I’d like to take a moment to write about Christopher French’s “Haunted Room” experiment. I consider it to be flawed. I have no expertise in the role of ultrasound in anomalous experiences, so I won’t comment on that aspect of his paper, but I do have experience with rendering Persinger’s signals so that they can be accurately produced with computer sound cards.
Christopher French created a room for his experiment and filled it with magnetic signals (fed by an audio source) and ultrasound. He wanted to see if subjects and controls had the same response to these stimuli, which have been implicated in paranormal experiences, including ghosts and poltergeist. French did not succeed in creating a synthetic “haunted room”. His paper has been touted as a refutation of Persinger’s work with magnetic stimulation, but French assumed that getting his stimuli right would be easy. It’s not. Rendering the signals correctly is a specialized job in an area where French (et al.) had no experience.

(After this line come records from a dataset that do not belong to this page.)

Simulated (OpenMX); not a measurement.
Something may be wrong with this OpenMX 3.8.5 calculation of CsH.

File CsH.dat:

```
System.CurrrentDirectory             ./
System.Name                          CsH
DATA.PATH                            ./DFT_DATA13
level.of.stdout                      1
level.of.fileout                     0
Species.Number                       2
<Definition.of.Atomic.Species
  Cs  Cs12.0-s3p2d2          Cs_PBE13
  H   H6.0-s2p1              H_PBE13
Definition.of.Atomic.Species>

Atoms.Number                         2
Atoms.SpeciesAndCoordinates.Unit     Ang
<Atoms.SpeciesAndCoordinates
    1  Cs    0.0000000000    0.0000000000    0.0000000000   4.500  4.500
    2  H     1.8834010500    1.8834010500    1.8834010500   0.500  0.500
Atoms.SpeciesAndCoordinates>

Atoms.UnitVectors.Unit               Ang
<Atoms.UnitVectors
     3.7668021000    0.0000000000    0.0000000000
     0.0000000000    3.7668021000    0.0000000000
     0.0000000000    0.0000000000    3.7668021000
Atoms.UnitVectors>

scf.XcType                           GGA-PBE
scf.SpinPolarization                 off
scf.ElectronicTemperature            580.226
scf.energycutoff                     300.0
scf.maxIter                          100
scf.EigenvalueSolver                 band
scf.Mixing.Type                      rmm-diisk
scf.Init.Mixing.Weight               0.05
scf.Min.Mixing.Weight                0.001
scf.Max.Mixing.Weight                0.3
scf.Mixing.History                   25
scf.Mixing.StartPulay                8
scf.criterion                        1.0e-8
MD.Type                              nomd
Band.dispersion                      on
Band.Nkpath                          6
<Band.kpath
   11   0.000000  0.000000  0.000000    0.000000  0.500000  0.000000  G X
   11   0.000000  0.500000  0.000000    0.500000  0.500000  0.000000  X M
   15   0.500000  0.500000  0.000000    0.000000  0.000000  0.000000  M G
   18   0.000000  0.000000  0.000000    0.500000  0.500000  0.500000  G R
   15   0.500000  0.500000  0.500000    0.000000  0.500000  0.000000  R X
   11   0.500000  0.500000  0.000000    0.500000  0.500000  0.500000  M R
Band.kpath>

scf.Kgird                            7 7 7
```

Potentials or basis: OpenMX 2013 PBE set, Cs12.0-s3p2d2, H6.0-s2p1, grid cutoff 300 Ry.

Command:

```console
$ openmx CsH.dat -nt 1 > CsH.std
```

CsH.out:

Here is one quote from French (et al.’s) paper:
“The Persinger burst pattern was generated by constructing a table of values from the graph of the waveform used and then converting these numeric values into a 16-bit.wav file using Goldwave (software) at a sample rate of 1000 Hz for playback via the computer’s sound card.”
The Shakti and Shiva signals use a much higher sample rate, and French used a method of rendering the signals I used in their first draft, which Persinger and Koren did not accept (the third draft was the first they accepted). The signals used now represent the eighteenth (18th) draft. I won’t burden the reader with the history of the development of these signals. I will only say that French made assumptions about rendering Persinger’s signals that aren’t supported in my experience. Going from a graph to an audio signal isn’t enough. His signals never had any chance of success. Rendering the signals isn’t a job for the inexperienced. Simple audio editors aren’t enough. In fact, doing it requires several proprietary softwares. French didn’t mention which type of sound card his computer used, and many of them just don’t have the low frequency response these signals require.
I can say that unless the signals are rendered in ways that overcome specific limitations of all contemporary sound cards, they won’t be Persinger’s signals at all. Anyone who claims that they rendered them using normal sound softwares will be making a false claim. The will not have created the signals.
Further, Persinger’s signals were developed for use in neural stimulation, while French used whole-body stimulation. When Persinger tried the same thing (filling a room with his signals), using his correctly configured patterns, the result was the same as French’s – no result. Whole body stimulation means that the whole brain will be evenly stimulated, while Persinger stimulates only the temporal lobes (in most, but not all, cases), and Persinger makes use of the brain’s hemispheric specializations by stimulating either one or both temporal lobe, a session design feature that can’t happen with whole-body stimulation.
In addition, French also wrote that:
“… all participants were informed in advance that they might experience unusual sensations whilst in the chamber”
This is a radical departure from Persinger’s suggestion that the subjects are participating in a “relaxation experiment”. This suggestion predisposes subjects to relax, but without ‘priming’ them to expect any kind of anomalous experiences.
French (et al.) also wrote:
“It may simply be that our choice of waveform was not suitable for our experimental set-up. We readily acknowledge that ours was a very conservative test of the hypothesis that complex EMFs may induce anomalous experiences in susceptible individuals and feel that further tests of the hypothesis are justified.”
It seems that French (et al.) were not as confident of their results as many of those who have commented on it. He may also have recognized that he used only one of the two signals Persinger uses. Of course, this is speculation. His statement goes beyond the usual “more research is called-for” disclaimer found in so many research papers.
In brief, French’s study started out to answer a reasonable research question, but he seems to have made assumptions without consulting experienced colleagues. One of these is that the information content in the geomagnetic field that Persinger says contributes to UFO reports, poltergeists, and ghostly sightings is the same as the information in the signal French tried to use (and they are not, and Persinger doesn’t claim they are). Second, that the easiest-to-render audio signal will be effective (it’s not).
If French had consulted with Persinger or I before he began this experiment, he would have been told all of this. However, he is critical, perhaps even hostile, towards belief in paranormal phenomena. The common and unfortunate practice (among both skeptics and believers) is to avoid contact with scientists who disagree with them when setting up their experiments. The Shiva and Shakti neural stimulation software’s end-user license agreements specify that agreement about research methods using them must come before experiments for publication (ensuring input from experienced lab techs), and hopefully this will ensure communication between colleagues before such experiments begin in the future.
Communication between colleagues is one of the foundations of science, especially when they are not in agreement.
End.
Reference:
French CC, et al., The “Haunt” project: An attempt to build a “haunted” room by manipulating complex electromagnetic fields and infrasound, Cortex (2008), j.cortex.2007.10.011.